Listen, computers don’t know what letters are. Everything in memory is some binary data, everything is a sequence of 0s and 1s, so called bits. Text, music, video, code, whatever. If you split these binary sequences into 8-digit pieces, you get bytes. There is an ancient physical and technical reason why bytes have exactly eight bits, but I won’t go there.
If you “glue” two bytes together, that’s called a ‘word’. A word has 16 bits. That’s just a term, it has nothing to do with linguistic words.
C# standardizes strings as a type of an array of 16-bit types called char (short for character). Arrays are continual random access sequences allocated in memory, and in this case you can address any 16-bit element inside this, typically much longer sequence of bits. Strings are basically word arrays, and there is a lot more to be said how exactly this works, but I don’t want to be accused of smoking.
C# designers made a decision to adopt the UTF-16 character encoding (16-bit Unicode Transformation Format), so that each word sequence represents a known data element across multiple machines. UTF-16 is just a conventional standard. So when you access the third element of the string “treehouse” you get a character “e” which is represented by this sequence 0000 0000 0110 0101, or just 0065 in a hexadecimal notation (0110 = 6; 0101 = 5). In a human-readable notation, Unicode standard annotates lowercase Latin letter ‘e’ as U+0065.
This is what char type does. It stores the 16 bits, so it’s just a single word, but also a 16-bit value, because every such sequence on a computer correlates directly with a binary number. For convenience however, C# compiler allows you to input the character (intended for the char type) as a single-letter text, so you can also type ‘e’ in single-quotes and it will do the translation for you. However, this type is still internally considered to be an integer, and that’s why you can add two chars together.

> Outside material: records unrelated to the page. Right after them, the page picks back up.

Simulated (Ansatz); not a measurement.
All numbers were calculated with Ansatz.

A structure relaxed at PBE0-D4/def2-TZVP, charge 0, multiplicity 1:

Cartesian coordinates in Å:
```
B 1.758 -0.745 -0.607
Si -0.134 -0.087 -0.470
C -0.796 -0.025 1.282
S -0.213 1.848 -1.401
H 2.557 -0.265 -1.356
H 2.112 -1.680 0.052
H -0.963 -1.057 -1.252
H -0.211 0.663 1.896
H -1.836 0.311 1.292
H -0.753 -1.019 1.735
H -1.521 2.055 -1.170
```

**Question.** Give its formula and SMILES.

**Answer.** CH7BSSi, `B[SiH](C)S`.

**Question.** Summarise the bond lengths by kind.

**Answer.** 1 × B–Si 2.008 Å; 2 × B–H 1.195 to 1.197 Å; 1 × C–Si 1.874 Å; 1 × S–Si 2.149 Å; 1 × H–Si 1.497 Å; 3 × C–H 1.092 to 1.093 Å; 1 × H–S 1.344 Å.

This is a bit advanced for a beginner, but incredibly useful because these Unicode standards are made to be compatible with how programmers are used to treat text, and so you can basically use them to determine the relative positioning between the letters in the alphabet, which is useful when sorting and comparing text, or when converting between lowercase and uppercase and so on, because there is some degree of order and rules that are followed by these standards, so that working with machine text is more consistent and versatile.
Finally, make sure you understand that – fundamentally – there are no other types of data other than 0s and 1s on a digital computer. Everything else is just an ongoing hallucination made by clever conversions of 0s and 1s to another signal. This is typically done by hardware, not software. However, software, at a level of a modern programming language, likes to pretend that there are various data types, such as text, decimal values, colors, or vectors, and this is mostly because this makes complex programs much easier to write and maintain and you are less likely to mix and match wrong types of data (this is what type is in C#). In reality, in memory and in CPU, it’s all just a soup of discrete noise maintained by slightly different amounts of voltage.